The banker will also, on a day to day basis examine the manner the borrower operates his account. If there are frequent excesses in the overdraft due to the borrower issuing cheques without ensuring that there are adequate funds the banker may even be forced to dishonour the cheques. If Raman Menon had issued such cheques, in the first few instances his banker may have called him and told him that there are inadequate funds and asked him to deposit cash to enable him to honour the cheques. After a while, if this continues the banker would dishonour the cheques.

Rusi Daruwalla, in regard to the term loan he has taken, would be expected to pay interest and principal installments on due dates. If he does not do so there would be reminders and yet more reminders.

Borrowers would be wise to honour the commitments they have made and adhere to the conditions laid down as they would then be able to establish a good credit record with their bank. This would enable them should they require to get additional loans from their bankers at future dates. If a borrower is tardy and lackadaisical and if at a later date he wishes to increase his loan/ credit facilities, his banker may not be receptive.

As far as the banker is concerned post disbursal monitoring is as important, if not more important than the credit appraisal process itself because upon this depends whether he gets repaid. CONCLUSION

Presentation is extremely important. First impressions count enormously. One tends to be favorably impressed and more inclined to view a person or proposal favorably if the first sighting of the person/ proposal is good. A well presented, well researched credit application inspires confidence. A credit application that addresses all the issues and concerns that a banker may have will usually go a long way in convincing the banker of the professionalism and competence of the intending borrower and on the borrower’s ability and intention to repay. On the other hand if it is badly presented the impression that the banker would have is that the prospective borrower does not know his business, is confused, is disorganised or may be unable to repay. Such an impression could result in the loan being rejected.

The presentation must be direct. It must detail the risks and the strengths of the project/ company that seeks the facility and explain how the loans will be serviced and repaid. It must communicate forcefully and unambiguously. It must not meander or be verbose.

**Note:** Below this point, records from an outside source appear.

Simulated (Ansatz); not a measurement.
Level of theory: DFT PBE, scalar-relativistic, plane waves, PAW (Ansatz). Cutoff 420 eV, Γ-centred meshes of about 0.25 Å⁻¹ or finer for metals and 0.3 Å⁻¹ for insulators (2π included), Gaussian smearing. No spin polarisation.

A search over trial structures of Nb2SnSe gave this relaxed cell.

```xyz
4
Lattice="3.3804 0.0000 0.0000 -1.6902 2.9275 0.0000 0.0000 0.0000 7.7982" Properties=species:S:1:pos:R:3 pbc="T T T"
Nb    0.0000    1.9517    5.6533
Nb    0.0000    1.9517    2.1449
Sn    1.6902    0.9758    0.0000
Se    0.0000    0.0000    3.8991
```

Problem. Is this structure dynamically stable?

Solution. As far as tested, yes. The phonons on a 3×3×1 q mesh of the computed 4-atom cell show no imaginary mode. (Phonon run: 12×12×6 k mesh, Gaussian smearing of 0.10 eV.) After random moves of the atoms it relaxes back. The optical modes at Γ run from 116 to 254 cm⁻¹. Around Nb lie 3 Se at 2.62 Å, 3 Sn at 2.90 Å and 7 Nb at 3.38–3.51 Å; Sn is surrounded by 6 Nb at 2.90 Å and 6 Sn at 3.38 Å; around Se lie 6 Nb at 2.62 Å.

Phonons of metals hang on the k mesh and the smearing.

It must be remembered that the banker who reads the proposal is a busy man. He has

several proposals to read and the last thing he wants is a badly presented report that has several gaps. He has to make a decision quickly and if there are issues that have not been addressed his initial reaction would be to place it aside to look at when he has time. More often than not he will forget it. On the other hand if all the issues are addressed he will be inclined to look at the proposal favorably.

It must however be remembered that a well presented well structured application cannot make an unviable project viable or a bad loan good. The presenter will therefore be wise to detail all the possible risks as this will underline the prospective borrower’s integrity and transparency.